High Ground
Defense · Space · Capital Markets
The Public-Market Turn

Issue 004

April 17, 2026

InterVallo LLC

Jennifer Ross

The SPACs Are Back. Read Them Harder This Time.

A space-focused SPAC listed on Nasdaq in January with roughly $230 million in trust and a 24-month clock. It is not alone. Good companies do traditional IPOs. The ones choosing SPACs are telling you something about the path they declined.

Space Asset Acquisition Corp. listed on Nasdaq in January 2026 with roughly $230 million in trust. The sponsor is Raphael Roettgen, an ex-investment banker who abandoned a space-focused SPAC in 2022 when the blank-check market for space collapsed. He is back. He is not the only one. A lot of us wrote the space SPAC off two years ago as structurally broken. It is structurally unchanged. It is also reappearing.

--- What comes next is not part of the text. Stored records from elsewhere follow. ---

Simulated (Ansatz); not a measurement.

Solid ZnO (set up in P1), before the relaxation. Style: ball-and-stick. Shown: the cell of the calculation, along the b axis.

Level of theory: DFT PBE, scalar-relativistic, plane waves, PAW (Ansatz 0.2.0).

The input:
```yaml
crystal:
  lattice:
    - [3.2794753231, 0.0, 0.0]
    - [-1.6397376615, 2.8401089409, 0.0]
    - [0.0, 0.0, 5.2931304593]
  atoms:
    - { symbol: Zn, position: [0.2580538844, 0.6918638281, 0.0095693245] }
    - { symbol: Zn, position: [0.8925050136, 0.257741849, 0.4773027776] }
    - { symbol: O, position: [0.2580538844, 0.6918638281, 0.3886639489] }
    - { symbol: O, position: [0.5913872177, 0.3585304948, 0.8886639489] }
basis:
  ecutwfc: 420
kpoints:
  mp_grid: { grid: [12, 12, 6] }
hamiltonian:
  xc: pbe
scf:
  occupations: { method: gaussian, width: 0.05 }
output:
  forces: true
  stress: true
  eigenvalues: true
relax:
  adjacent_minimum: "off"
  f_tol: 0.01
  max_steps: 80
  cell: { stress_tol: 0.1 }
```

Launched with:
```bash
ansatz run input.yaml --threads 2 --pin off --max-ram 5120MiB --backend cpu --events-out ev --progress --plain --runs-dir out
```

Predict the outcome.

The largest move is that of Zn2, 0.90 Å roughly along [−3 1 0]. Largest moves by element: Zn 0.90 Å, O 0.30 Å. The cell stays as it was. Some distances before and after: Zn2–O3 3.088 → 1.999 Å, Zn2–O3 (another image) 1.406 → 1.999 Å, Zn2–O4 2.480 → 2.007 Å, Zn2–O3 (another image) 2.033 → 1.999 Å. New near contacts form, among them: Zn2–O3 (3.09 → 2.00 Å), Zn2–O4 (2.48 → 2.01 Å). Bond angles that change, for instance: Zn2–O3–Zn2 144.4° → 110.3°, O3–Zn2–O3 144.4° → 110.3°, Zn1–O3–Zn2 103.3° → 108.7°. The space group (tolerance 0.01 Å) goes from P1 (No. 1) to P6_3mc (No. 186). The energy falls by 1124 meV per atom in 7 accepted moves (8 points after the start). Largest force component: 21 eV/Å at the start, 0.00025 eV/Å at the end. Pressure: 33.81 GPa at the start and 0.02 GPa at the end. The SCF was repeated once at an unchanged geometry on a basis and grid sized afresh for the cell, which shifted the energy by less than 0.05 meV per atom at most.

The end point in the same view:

There is a real change in the target pool. In 2021, most space SPAC targets were pre-revenue concept companies valued on 2028 projections. A cohort of defense-adjacent space companies now has revenue, government customers, and unit economics that did not exist five years ago. That cohort is not, for the most part, the cohort choosing SPACs. Good companies do traditional IPOs. An S-1 is a harder document to write than a de-SPAC proxy, and that is the point. The discipline required to survive S-1 review is part of what builds durable investor trust on the other side. Companies that elect the SPAC path are telling you something about the traditional path they declined.

What has not changed is the structure of the vehicle. A SPAC is a compromised way to take a company public. The sponsor earns a promoted return regardless of whether the deal performs. The trust runs a clock — typically 18 to 24 months — that pressures the sponsor to find a target whether or not the right target exists. The merger vote and the redemption right are structurally separated, which means the people approving the deal and the people taking cash off the table are often not the same people. And forward-looking statements in a de-SPAC proxy are protected by a safe harbor that does not apply to a traditional S-1. The projections carry less legal risk in a SPAC. They also carry less scrutiny.

A USSF supplier that walks through the de-SPAC door discloses material about future contract revenue, margin structure, and capability milestones that is almost always more aggressive than what the same company would put in an S-1. The forward projections become the story. The forward projections become the stock price. The forward projections become the pressure a newly public company faces every ninety days.

Four questions before you trust a de-SPAC'd supplier

Sponsor track record. Has this sponsor taken a company public before? What happened after? A sponsor whose prior deal is trading at twenty cents on the dollar is not the same as one with a book of completed, still-intact deals. Trust and PIPE composition. A PIPE anchored by defense primes, sovereign wealth, and committed long-term capital signals one thing. A PIPE filled with crossover hedge funds and retail vehicles signals another. Target readiness for public-company cadence. Does the CFO have public-company experience? Are SOX controls in place now — not slated for after close? A company that has never published audited quarterly financials is not ready for the first one in ninety days. Use of proceeds. Is the cash funding product, manufacturing, and delivery against contracted backlog — or is a meaningful share flowing to insider secondary, sponsor promote, and advisor fees? Read the proxy.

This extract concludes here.